This was memorable. You seemed to have constructed your ideas quite fluidly instead of scribbling ideas in different layers. The three repetitions of support was effective and I felt that it really helps the reader keep his train of thought.

i'm on the outside looking through her window
dangling from old reggie's oak

she breaks panes with a bowling ball

i'm on the ground looking up through broken eyes,
laying beside old reggie's oak

This was excellent, to say the least. You've really found that spark within yourself that I think was lacking, relatively. You failed to push yourself and in the end all the reader got were abstract messages with no real "Saw". It felt to hit as well as it was implying, but now i think you're coming deep within yourself and obtaining that "Saw".

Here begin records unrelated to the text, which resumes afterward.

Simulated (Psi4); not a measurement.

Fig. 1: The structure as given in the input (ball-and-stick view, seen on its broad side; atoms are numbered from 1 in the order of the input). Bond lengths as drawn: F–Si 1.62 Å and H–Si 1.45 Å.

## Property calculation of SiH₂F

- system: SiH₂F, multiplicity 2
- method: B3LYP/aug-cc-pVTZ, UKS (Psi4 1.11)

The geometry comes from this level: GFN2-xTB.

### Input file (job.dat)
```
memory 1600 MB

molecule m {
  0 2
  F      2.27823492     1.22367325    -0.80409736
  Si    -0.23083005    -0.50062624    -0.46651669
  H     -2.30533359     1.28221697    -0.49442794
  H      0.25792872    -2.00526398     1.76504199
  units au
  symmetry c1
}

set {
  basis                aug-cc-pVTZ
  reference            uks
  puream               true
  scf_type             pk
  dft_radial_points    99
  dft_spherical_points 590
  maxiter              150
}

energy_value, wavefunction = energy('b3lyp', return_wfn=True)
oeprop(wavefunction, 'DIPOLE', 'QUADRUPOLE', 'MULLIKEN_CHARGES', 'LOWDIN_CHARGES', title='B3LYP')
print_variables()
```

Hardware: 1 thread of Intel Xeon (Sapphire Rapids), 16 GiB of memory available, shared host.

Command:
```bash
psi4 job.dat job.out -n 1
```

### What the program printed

scooner street lost its appeal since then
becky (s)ain't my ho no mo' (Does this really work?)
i don't catch no more
she leaps from shrubberies and i'm
supposed to catch her without
bending my knees
but
i flinch
she falls
i chuckle
she buckles
and sir doctor gets a paycheck


This showed a good amount of originality and self-conscious. It had great flow and nothing felt hindered or, dare I say, premature. Not only with this final stanza but It didn't feel premature, at all, in my sense. Some of your previous pieces felt some what "premature" in the sense that you know what you're trying to say, what meaning you're trying to convey and the general synopsis of the poem but yet you don't know how to start it or, even, how to end it. I think pieces such as "Prayer" had great potential, potential that you just didn't know what direction to take to next. That's just my general view but I got to say that this felt more complete, in itself and not missing that little special "something" or spark.


Good work mate
#28
Quote by ZanasCross
c4c


crush souls with urethane
color outside the inside lines
inside the outside thighs
what? any image this conjures is either contradicted or mere nonsense. urethane is a empty word, it is cold, unfeeling and has few connotations that make using it worthwhile, in my humble opinion of course. outside and inside lines just makes me think you, as the author, has not a clue what he is actually talking about and is using a play on words gimmick to distract me from that fact. regardless of meaning, if these three lines were abolished from this poem it would already become clearer, more concrete, and better, without much, if any sacrifice in terms of content.
she leaps from trees and i'm
supposed to catch her without
bending my knees
okay. who is the she? who are you? cliche male? disembodied female? what makes you two special. what makes the experience(s) special. I'm busy, I've been a teenager, I don't have the desire or time to decipher or care about the convuluted meanings and poorly defined characters you've put in front of me.
support
support
support
beams
what? building metaphor, I get it, great. why the repetition. is it for repetitions sake? is it just to create a physical image with words (ala shape poetry)? if so then you are in the wrong buisiness as the average reader won't respond to shitty gimmicks like a mere three line emphatic (though severely unexplained) repetiton, I should know, I've tried.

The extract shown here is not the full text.